Hennessy: What Does it Taste Like?

Drinking Hennessy is an experience. You get a rich, fragrant cognac taste with hints of earthy spices and florals. The detail that goes into creating Hennessy deserves to be savored.

It’s an elegant liquor that is enjoyed amongst plenty of celebrities and those of elite status, but it is still approachable enough that anyone can enjoy it. Coming straight from the French region of Cognac, it's one of the most famous authentic cognacs in the world.

How I Would Describe the Taste of Hennessy

Some Hennessy will have a similar taste to wine, often described as a woody wine-like flavor or a burnt wine flavor. You can also taste some spices and herbs. There is a ton of care and attention to detail that goes into ensuring every single bottle of Hennessy is the best quality it can be.

Considering cognac can be aged over a period of time, one bottle of Hennessy might slightly differ from another.

Hennessy comes from the Ugni White grape that is grown in Cognac, France. This is what makes it true cognac. These grapes grow and are harvested and fermented similar to how wine is processed, and then it’s distilled twice and aged in a wood cask for anywhere from two to 30 years. The casks might be stored in different climatized environments, like dry or humid, which will either enhance or mute the flavor.

Hennessy is categorized into four different grades that describe how long the cognac has aged, and this will also help determine its flavor and featured aromas:

Hennessy V.S

Hennessy V.S. is usually aged for at least two years, and is the more affordable and accessible Hennessy on the market. It tends to be quite spicy, with hints of almond, brown sugar, and vanilla. It’s best enjoyed as a sipping cognac.

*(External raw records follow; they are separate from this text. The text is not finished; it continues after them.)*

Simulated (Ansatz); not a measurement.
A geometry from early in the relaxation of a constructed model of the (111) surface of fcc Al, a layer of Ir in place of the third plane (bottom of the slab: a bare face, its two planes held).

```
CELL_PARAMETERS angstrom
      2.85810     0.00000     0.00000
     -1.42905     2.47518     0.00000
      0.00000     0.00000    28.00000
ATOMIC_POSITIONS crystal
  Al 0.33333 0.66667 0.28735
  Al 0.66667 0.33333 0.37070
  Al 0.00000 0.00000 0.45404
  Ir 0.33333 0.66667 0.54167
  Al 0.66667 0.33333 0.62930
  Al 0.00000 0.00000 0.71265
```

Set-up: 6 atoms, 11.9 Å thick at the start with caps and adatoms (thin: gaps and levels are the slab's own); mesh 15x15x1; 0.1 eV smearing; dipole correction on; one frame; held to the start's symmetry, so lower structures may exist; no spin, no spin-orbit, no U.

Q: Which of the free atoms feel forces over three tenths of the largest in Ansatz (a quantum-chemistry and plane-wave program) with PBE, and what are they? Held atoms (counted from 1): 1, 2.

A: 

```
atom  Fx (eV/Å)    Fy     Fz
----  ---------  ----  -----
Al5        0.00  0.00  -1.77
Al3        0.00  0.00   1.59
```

Hennessy V.S.O.P Privilège

This variety of Hennessy is usually aged 15 years, and has been around for over two hundred years. It was originally created for King George IV. There are touches of honey and spice within this intriguing blend of cognac, which can be enjoyed either sipped or in a cocktail.

Hennessy X.O

This is the higher end Hennessy, with an incredible blend of about 100 eau-de-vie (what cognac is before it becomes cognac) aged for up to 30 years. They come together in special barrels and end up with a luxurious blend of spicy and fruity notes. This cognac is best enjoyed sipped—don't waste it by pouring it into cocktails.

Hennessy Black

Hennessy Black is the newer variety of Hennessy that combines pale and dark eau-de-vie that get aged in oak casks. This creates an interesting blend of fruit and honey forward flavors with hints of florals. This variety of Hennessy was made to be enjoyed in a variety of cognac cocktails.

Regardless of what type of Hennessy you choose, it’s important to note that the alcohol content is high; usually around 40% or higher. Therefore, taking shots of Hennessy or throwing back cocktails quickly may get you too drunk to appreciate the craftsmanship that has gone into each bottle.

Hennessy is a drink to be savored: a bottle can run you anywhere between $50 and $5000, so you want to taste it for as long as you can.

Why Do People Like Hennessy?

Hennessy has a strong and memorable flavor, no matter the variety chosen, so those who enjoy rich and fragrant red wine or strong dark liquors will most likely enjoy Hennessy.

Hennessy also has a reputation for being popular amongst rappers. While it continues to be featured in various hip hop and R&B songs, the enjoyment of Hennessy for the music industry pioneered by the Black community is much deeper than its name in lyrics.

Hennessy has also been a drink of choice throughout the African American community for generations. Brandy in and of itself has been a popular choice for family gatherings, celebrations, and holidays within the Black community, with Hennessy winning out as one of the preferred brands.

What's more, Hennessy decided to cater a lot of their advertising to Black publications, considering that it was the Black community that helped foster the growth of cognac when traveling through Europe after World War II. The brand has partnered with rappers in campaigns, and has been featured in hundreds of songs.

As well as the longstanding tradition of enjoying Hennessy as part of one’s heritage, Hennessy can be appreciated by anyone who likes the experience of drinking a liquor that is intricate in flavor, and enjoys the flavor of cognac as it’s sipped and once it coats the tongue.

Who Might Not Like Hennessy?

If you're not a fan of liquor with a bit of spice, you might find the flavor of Hennessy a little too strong for your liking. It is not a very sweet liquor, and isn’t one that can or should be chugged or taken in shots.

For some, cognac can be a little bit of an acquired taste. It’s one of those liquors that you either like a lot, or you don’t like at all. Those who prefer white wine over red wine may not be fans of cognac either, as the drinks are similar in some ways.

If you like the idea of drinking Hennessy but don't want that pure liquor taste, try it in a cocktail. There are plenty of options so you can experiment until you find one that suits your tastes.

How Is Hennessy Usually Served?

Hennessy tends to be best experienced straight from the glass—at least for the higher end varieties. The brandy should be sipped so you can really take in the flavor. As I previously mentioned, there is an established grading system for Hennessy, all with different notes and flavor profiles.

If you are going to sip on some Hennessy, you can either pour it straight into a brandy or cognac glass or serve it on the rocks.

Hennessy Black or Hennessy V.S.O.P Privilège can be incorporated into any classic cocktail featuring brandy as the spirit of choice. These varieties pair especially well with cocktails that are citrus-forward. Hennessy can also add a sophisticated and rich touch to a dessert inspired cocktail.

When it’s cold outside, a splash of Hennessy in your coffee, eggnog, or cocoa can also make for an excellent after-dinner indulgence that warms up the bones.